As a young man, Doug was also discipled by Robert Gifford, a great preacher of the Word and pastor of Sovereign Grace Baptist Church, who communicated to Doug a passion for Christian apologetics and the sovereignty of God. Because of his father's work as a statesman, Doug had the opportunity to spend time with, and learn from, many of the great Christian leaders of the last 30 years. It was during this time, however, that Doug came to realize that the greatest witness a man could offer for Jesus Christ was not what he knew, but how he lived his life as a father and a husband. It was at this time that God began to build a vision in Doug's life for seeing the restoration of biblical manhood, godly femininity, and the Christian home.
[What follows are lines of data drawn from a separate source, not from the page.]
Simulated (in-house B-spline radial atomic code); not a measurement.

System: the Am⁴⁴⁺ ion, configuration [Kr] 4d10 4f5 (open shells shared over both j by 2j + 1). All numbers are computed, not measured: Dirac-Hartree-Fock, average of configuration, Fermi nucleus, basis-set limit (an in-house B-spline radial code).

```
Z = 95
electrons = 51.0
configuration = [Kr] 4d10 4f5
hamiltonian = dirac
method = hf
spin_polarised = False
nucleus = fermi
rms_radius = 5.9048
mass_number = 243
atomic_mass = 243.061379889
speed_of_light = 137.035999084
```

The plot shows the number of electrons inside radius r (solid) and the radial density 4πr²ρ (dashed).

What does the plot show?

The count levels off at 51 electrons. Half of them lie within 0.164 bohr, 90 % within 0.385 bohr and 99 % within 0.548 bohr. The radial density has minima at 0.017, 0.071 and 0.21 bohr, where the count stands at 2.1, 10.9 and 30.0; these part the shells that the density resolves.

While running a Christian newspaper in college, Doug met Beall, a young woman who ran a ministry to unwed mothers called “Alternatives to Abortion” (interestingly enough, Beall herself had been adopted). Five years later, on “the happiest day of my life — except for every day after that,” Doug and Beall were married. Doug attended law school for the purpose of developing skills that would help him defend home educators and Christian parents from State tyranny. He graduated from George Mason School of Law, where he studied under judges Robert Bork and Doug Ginsberg. He served for six years at the Home School Legal Defense Association in multiple capacities including staff attorney and Director of the National Center for Home Education.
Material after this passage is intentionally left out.